Obama Administration Committed to Fast-Track Trade Authority
Ben Weyl | March 19, 2013 | CQ News
The Obama administration renewed its commitment Tuesday to seek fast-track trade authority from Congress and key senators said they want to move forward quickly on advancing a measure considered critical to approving new trade agreements.
Acting United States Trade Representative Demetrios Marantis told the Senate Finance Committee the administration will pursue the trade authority with Congress as it presses negotiations toward the Trans-Pacific Partnership and a new trade pact with Europe.
“In support of our market-opening efforts, we look forward to beginning work with you on Trade Promotion Authority,” Marantis said.
Marantis did not give a time frame for an administration effort on what’s commonly called fast-track authority, a tool that clears a smoother path toward congressional approval of trade agreements. Businesses and many lawmakers have criticized the White House for giving trade a low priority in President Barack Obama’s first term, and senators urged Marantis to move quickly on the new authority.
“Given this ambitious agenda, the need for Trade Promotion Authority is clear,” said Finance Chairman Max Baucus, D-Mont. “TPA is a key negotiating tool and will help bring these trade agreements to a successful conclusion. It has been more than a decade since we renewed TPA and the world has changed in that time.”
Orrin Hatch, R-Utah, the ranking member of the panel, said the administration needs to follow up on promises made by then-U.S. Trade Representative Ron Kirk to engage with Congress.
“Now, the president’s 2013 Trade Policy Agenda says the president will work with Congress on Trade Promotion Authority,” Hatch said. “I take this promise as a sign of progress, but we have already wasted four years. TPA could have been done a long time ago. We can’t afford to waste any more time.”

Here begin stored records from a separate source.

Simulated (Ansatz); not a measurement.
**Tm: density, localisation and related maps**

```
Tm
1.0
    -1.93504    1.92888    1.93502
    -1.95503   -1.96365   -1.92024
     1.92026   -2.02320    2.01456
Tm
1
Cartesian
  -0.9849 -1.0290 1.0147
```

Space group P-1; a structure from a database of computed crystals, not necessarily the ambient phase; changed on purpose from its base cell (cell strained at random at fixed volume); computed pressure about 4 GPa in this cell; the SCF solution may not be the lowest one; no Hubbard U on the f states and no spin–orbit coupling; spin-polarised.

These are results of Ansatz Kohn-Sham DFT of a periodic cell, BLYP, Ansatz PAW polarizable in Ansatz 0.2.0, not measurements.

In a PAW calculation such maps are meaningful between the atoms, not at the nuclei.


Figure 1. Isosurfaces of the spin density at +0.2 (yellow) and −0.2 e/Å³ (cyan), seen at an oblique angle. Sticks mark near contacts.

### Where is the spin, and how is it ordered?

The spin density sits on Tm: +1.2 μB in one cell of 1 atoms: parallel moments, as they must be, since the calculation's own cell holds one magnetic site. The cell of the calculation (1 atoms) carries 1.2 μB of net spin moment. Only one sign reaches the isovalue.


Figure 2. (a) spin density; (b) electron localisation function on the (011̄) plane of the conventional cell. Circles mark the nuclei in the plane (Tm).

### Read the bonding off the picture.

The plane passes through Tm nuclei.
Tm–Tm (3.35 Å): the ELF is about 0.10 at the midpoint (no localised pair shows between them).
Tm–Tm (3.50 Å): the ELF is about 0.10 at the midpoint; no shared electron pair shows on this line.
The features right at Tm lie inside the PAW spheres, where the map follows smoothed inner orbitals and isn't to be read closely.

Under fast-track rules, a trade deal must receive an up-or-down vote in both chambers, without amendment, within 90 days of being submitted by the White House. Congress has never rejected a trade agreement submitted under those procedures.
Congressional Republicans have long criticized Obama for not requesting a renewal of the authority, which expired in 2007, and business groups point to it as evidence of the administration’s limited ambitions for trade.